That's different from today's answer, which lets you do it:

>> append string #{CC81}
== "é"

I'm not particularly afraid to go in this direction, but there are some glitches.

I gather not all combining character sequences people might use canonize to a single codepoint. Some meaningful sequences to readers are only available as their decomposed forms, and normalization just ensures that the combining marks are in the same byte order.

This means that if you're in the position of the terminal implementer, then so long as you are dealing with a character that could be composed with something in non-canonized form you'd have to wait for a non-composable character (?) before you print anything... or be able to go back. It seems to me nonsensical that the combining characters come after the character you combine with. Maybe we should buck the trend with our own format that puts them first, at least in streaming cases.

Anyway, just wanted to write down some more thoughts about this heinous thing.

bradrn · June 13, 2024, 10:38am

I can answer this question quite straightforwardly: please God, no!

Let’s start with the difficulties it creates for programmers. Making append string #{CC81} error would be a massive nightmare for any kind of string processing. Parsing and generation would become drastically more complicated as programs would now need to guard against an ‘invalid’ character ever being in the wrong place. My own Brassica (which I still hope to reimplement in Ren-C one of these days) would become near-impossible to write without crashing unexpectedly.

Then there’s the fact that normalising strings everywhere is conceptually the wrong thing to be doing: generally you want to keep strings in their original representation. ‘Normalisation’ may sound like a desirable thing, but in general it isn’t. It’s useful if you happen to have a need to test string equality, but pretty much nowhere else. And the consequences of over-normalising can be severe: normalisation can change strings in ways which aren’t necessarily obvious. (The URL problem you gave is just one example of this.)

Another point to consider is that there are four separate normalised forms. This should give you a clue that none of them is entirely sufficient on their own. Instead, which to pick depends on precisely what you want ‘string equality’ to mean in each specific case. Forcing one normalisation method would make it difficult if one ever needs to use any of the others.

So, in sum: this is an extraordinarily bad idea, with almost no advantages. Don’t do it.

(Although, if you want, a ‘normalised string equality’ operator might not be a bad idea.)

hostilefork · June 13, 2024, 9:10pm

I hope you agree that allowing append string #{CC} would be bad, and that today's behavior is good:

>> string: "e"
== "e"

>> append string #{CC}
** Script Error: String aliased as BINARY! can't become invalid UTF-8

If you want arbitrary bytes, you have to keep everything as BINARY!:

>> bytes: to binary! "e"
== #{65}

>> append bytes #{CC}
== #{65CC}

But TEXT! must be valid UTF-8 on every operation:

>> to text! bytes
** Script Error: invalid UTF-8 byte sequence found during decoding

I'm pleased with all of that.

Per my writing criticizing the robustness principle, the system would be mandating that input already be normalized and keeping things normalized at all times. This gives a saner foundation to the process.

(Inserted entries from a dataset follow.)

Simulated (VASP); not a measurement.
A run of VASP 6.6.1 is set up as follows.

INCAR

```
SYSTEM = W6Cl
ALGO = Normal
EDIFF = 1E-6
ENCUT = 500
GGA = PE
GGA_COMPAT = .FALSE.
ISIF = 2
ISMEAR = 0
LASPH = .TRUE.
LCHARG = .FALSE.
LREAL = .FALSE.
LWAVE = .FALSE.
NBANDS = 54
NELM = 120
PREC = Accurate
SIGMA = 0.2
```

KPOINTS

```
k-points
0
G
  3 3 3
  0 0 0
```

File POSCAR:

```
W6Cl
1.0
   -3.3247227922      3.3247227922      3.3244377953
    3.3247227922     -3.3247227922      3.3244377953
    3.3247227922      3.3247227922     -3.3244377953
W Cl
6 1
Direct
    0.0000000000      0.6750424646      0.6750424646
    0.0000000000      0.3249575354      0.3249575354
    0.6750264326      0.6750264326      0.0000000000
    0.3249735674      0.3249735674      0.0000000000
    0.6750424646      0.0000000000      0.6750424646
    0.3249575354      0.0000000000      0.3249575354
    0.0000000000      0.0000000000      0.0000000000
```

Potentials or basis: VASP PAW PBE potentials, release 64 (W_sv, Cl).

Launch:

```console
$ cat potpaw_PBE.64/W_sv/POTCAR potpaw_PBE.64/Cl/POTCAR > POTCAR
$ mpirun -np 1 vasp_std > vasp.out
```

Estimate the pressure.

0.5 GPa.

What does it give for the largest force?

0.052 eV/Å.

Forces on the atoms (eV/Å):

I did suggest that perhaps there be a middle tier... where TEXT! enforces NFC as an additional constraint on top of UTF-8!, and UTF-8! does its enforcement on top of BINARY!.

Because forcing you to use BINARY! for all non-NFC would lose the advantages of the already-existing codepoint coherence. Seems like a waste.

But most of the system would use TEXT! as currency in canon form.

Because I see this as a direct analogy to the constraint of maintaining valid UTF-8, I don't see this as being oppressive. It keeps you sane.

The current state of things is what I find oppressive:

>> single: to text! #{C3A9}
== "é"

>> double: to text! #{65CC81}
== "é"

>> length of single
== 1

>> length of double
== 2

So paralleling the "UTF-8 Everywhere Manifesto", I'd say the "NFC Everywhere Manifesto" has the potential to make people's lives better and not worse.

Giving an oft-better answer for LENGTH OF makes yet another argument for why to pick NFC.

If you were assured that all the TEXT! in the system was in NFC, you would not have any troubles when you went searching for substrings, because the substrings would also be NFC.

bradrn · June 14, 2024, 11:56pm

Yes, I agree with this. In fact, I’ll go even further: appending arbitrary bytes to a string shouldn’t ever be allowed. You should be required to use an encoding to convert it to a string before appending.

(This is what Haskell does. You can append Text to Text, and ByteString to ByteString, but to append a ByteString to Text you need to first convert it specifying an encoding.)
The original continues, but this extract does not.